The Latest Development on POPs and K-REACH
Regulations once limited to chemical products are increasingly being extended to articles, with growing momentum to manage chemicals under the precautionary principle. Recent developments under the Stockholm Convention and their national implementation illustrate how COP decisions and POPRC reviews continue to add substances of concern (e.g., Dechlorane Plus, UV 328, MCCPs, LC-PFCAs). These listings have prompted accelerated restrictions, bans, or import limits in several jurisdictions. Many countries update domestic prohibitions soon after Convention listings, expanding both the geographic scope and pace of compliance obligations for chemical products and articles used in semiconductor manufacturing.
For the semiconductor supply chain, two operational impacts are particularly prominent. First, the multilayered and specialized nature of the supply chain makes obtaining reliable upstream chemical data difficult, complicating compliance assessments and materials management. Second, K-REACH 2025 amendments introduce a presumption of hazard for substances without test data, establish new hazardous substance groupings, and revise notification and registration thresholds — all of which increase documentation and risk management obligations for manufacturers and downstream users.
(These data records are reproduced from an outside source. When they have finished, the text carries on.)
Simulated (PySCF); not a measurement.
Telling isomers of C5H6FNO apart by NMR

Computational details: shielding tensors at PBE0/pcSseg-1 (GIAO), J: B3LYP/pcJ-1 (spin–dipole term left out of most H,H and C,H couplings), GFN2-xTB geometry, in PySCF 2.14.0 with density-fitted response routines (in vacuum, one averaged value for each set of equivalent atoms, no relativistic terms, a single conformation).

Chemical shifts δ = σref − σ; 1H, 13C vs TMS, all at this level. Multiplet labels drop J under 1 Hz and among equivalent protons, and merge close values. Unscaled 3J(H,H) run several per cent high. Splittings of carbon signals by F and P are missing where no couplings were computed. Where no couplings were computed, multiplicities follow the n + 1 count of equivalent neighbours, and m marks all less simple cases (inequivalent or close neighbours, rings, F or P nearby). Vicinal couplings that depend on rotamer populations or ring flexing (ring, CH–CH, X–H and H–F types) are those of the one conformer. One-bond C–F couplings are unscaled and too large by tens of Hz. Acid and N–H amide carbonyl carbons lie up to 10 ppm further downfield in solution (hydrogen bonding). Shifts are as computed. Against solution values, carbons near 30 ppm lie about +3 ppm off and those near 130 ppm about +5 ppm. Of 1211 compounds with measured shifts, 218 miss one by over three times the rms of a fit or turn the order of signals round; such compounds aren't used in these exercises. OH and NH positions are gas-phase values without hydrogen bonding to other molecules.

Practical responses include early prioritization of at-risk substances and processes, strengthened supplier data flows with formal Annex/MSDS verification, workplace exposure assessment and application of the hierarchy of controls, and a staged roadmap that combines short-term containment with mid- to long-term supply chain transparency and substitution planning. These approaches aim to secure regulatory compliance while maintaining product continuity in a rapidly evolving global landscape.